Problem description

In developing database systems, generating IDs is a crucial task. IDs ensure the uniqueness of data, facilitate queries, and establish relationship constraints in databases. Most modern database management systems (DBMS) can generate auto-increment IDs. We can delegate this task to the DBMS entirely and not worry about the uniqueness. However, there are several reasons why we shouldn’t use auto-increment IDs, especially for distributed systems. The most important reason is that in distributed systems with independent servers, using per-server auto-increment IDs does not guarantee uniqueness and can lead to duplication problems.

Snowflake ID is the solution developed by Twitter engineers to address this problem. According to statistics, about 6,000 tweets are written and posted on Twitter every second. How can we generate 6,000 IDs per second independently on multiple servers without collision?

Hold on! What about UUID?

UUID is also a widely used ID generation technique that has been used in software for a long time.

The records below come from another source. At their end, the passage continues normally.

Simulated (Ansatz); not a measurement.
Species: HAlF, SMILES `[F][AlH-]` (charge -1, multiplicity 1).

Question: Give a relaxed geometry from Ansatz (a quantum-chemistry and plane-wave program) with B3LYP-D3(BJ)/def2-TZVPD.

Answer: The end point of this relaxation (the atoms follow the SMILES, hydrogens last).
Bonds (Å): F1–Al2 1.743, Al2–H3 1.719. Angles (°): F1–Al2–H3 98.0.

The idea of this technique is to use a 128-bit number as an ID. A 128-bit integer means that if we use 6,000 IDs every second, it will take over 2^128 / (6000 * 3600 * 24 * 365) = 1.79838*10^27 (how is it pronounced, octillion?) to exhaust them. And if we randomly pick 103 trillion of 126-bit numbers, the chance of a collision is one in a billion. Of course, this number is not generated in a simple incremental count like 1, 2, 3, … but follows a certain standard. And when generated accordingly, UUIDs can solve the problem of generating non-duplicate IDs in distributed systems.

But it introduces another problem. 128-bits is unnecessarily large. And most computers don’t support us working directly with the 128-bit integer data type. So we usually have to use strings to process them. In addition, a large-size ID hurts the query performance because the index gets larger and operations/calculations become more costly.

Example UUIDs:

8fbb69e1-2132-4c86-911b-4cc182a5513a
b1f352c3-2126-4cca-9eec-349cdb69b611
6c7fa5c6-1b70-4b47-8690-760f2871943d
df495b1b-cd86-4e08-a42a-9f73d2c5afd1
13e1b2c2-ed6e-46ee-94a3-efce635ef268

Snowflake ID

To solve this problem, Twitter engineers introduced a system called Snowflake ID. The idea of this system is to programmatically generate a 64-bit integer to represent the ID. But how does each server independently generate this ID without collision?

The proposed method is as follows:

  • The first 1 bit is not in use (always 0) to make it fit into a signed integer (always positive).
  • The next 41 bits store information about the ID creation time, measured in milliseconds from a given point in time (epoch 1288834974657 in Unix time).
  • The next 10 bits store information about the machine requesting the ID.
  • The last 12 bits are a sequential counter from 1 to 4096. To avoid duplicate IDs within the same time frame on the same machine.

Snowflake ID Generate ID for database

The only scenario where collisions can occur is when a single machine requests more than 4096 IDs in a single millisecond (or in the case of Twitter, when a machine posts 4096 tweets in a millisecond). ⁤With Snowflake ID, we are able to solve the problem of generating non-duplicate IDs in distributed systems with a 64-bit integer. ⁤⁤Additionally, Snowflake ID itself contains information about the creation time. ⁤⁤Therefore, we can know the creation time of an ID just by looking at the ID, or we can sort by ID and get results sorted by time. ⁤

Conclusion

Is Snowflake ID the answer for every system? Absolutely not! Nothing is the answer for everything. Besides the ID generation strategies mentioned above, there are many other approaches (e.g. Flickr’s centralized ticket server). There are always many ways to solve a problem. Each goes with pros and cons. Don’t limit yourself to existing methods; always look for new, context-appropriate solutions.